Skip to content

Label Imputation

Handles the missing label problem: part of the population has unknown outcomes and can't be used directly for supervised training.

Common scenarios:

  • Loan applicants who were rejected — their default status is never observed
  • Holdout / control groups in A/B tests
  • Records from before a monitoring system was deployed

KNNLabelImputer

Finds k nearest labeled neighbours in feature space for each unlabeled record. Distance-weighted average of neighbour labels gives P(event).

import numpy as np
import polars as pl
from datasci_toolkit import KNNLabelImputer

rng = np.random.default_rng(0)
N_labeled   = 500
N_unlabeled = 200

X_lab = pl.DataFrame({f"f{i}": rng.normal(0, 1, N_labeled).tolist() for i in range(4)})
y_lab = pl.Series(((X_lab["f0"] + X_lab["f1"]).to_numpy() > 0).astype(float).tolist())

# Unlabeled comes from a biased region (selection bias)
X_unl = pl.DataFrame({
    "f0": rng.normal(0.5, 1, N_unlabeled).tolist(),
    **{f"f{i}": rng.normal(0, 1, N_unlabeled).tolist() for i in range(1, 4)},
})

imputer = KNNLabelImputer(n_neighbors=10, method="weighted").fit(X_lab, y_lab)

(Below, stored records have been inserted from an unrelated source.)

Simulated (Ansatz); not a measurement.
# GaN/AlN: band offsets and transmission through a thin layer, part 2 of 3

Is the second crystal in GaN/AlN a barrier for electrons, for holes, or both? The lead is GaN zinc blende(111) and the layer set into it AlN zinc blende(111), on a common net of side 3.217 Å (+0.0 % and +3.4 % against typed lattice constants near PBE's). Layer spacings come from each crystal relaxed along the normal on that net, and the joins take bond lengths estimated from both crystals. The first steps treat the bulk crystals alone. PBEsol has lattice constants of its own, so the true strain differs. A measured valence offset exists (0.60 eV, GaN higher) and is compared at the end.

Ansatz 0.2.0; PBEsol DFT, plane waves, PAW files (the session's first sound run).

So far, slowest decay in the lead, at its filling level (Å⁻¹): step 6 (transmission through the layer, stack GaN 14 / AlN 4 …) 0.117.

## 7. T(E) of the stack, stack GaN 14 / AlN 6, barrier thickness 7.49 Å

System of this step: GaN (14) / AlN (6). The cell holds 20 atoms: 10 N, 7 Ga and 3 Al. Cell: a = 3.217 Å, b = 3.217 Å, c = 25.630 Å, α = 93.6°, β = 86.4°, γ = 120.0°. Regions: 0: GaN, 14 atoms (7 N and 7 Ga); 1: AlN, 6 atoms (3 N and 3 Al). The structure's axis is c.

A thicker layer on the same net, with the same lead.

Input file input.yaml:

# P(event) for each unlabeled record
proba = imputer.predict_proba(X_unl)
print(proba[:5])

transform() — weighted duplication

Converts each unlabeled record into two rows: (target=1, weight=p̂) and (target=0, weight=1−p̂). This preserves expected event count while keeping all records in training.

imputed = imputer.transform(X_unl)
print(imputed.head(6))
# Each original row becomes two rows with complementary weights

Combining labeled and imputed data

# Labeled data
labeled = X_lab.with_columns([
    y_lab.alias("target"),
    pl.lit(1.0).alias("weight"),
])

# Stack labeled + imputed
training_set = pl.concat([labeled, imputed], how="diagonal")

Parameters

Parameter Default Description
n_neighbors 10 Number of nearest neighbours
metric "minkowski" Distance metric (any sklearn-compatible metric)
method "weighted" "weighted" (distance-weighted) or "uniform"

TargetImputer

When you already have probabilities from another source and just need to convert them to training rows.

from datasci_toolkit import TargetImputer
import numpy as np

proba = np.array([0.1, 0.3, 0.55, 0.7, 0.9])

Three strategies

weighted — duplicate each row: (target=1, w=p) + (target=0, w=1−p)

t = TargetImputer(method="weighted").fit(proba)
print(t.transform())

randomized — Bernoulli draw: single row, target ∈ {0, 1}

t = TargetImputer(method="randomized", seed=42).fit(proba)
print(t.transform())

cutoff — hard threshold at cutoff (default 0.5)

t = TargetImputer(method="cutoff", cutoff=0.5).fit(proba)
print(t.transform())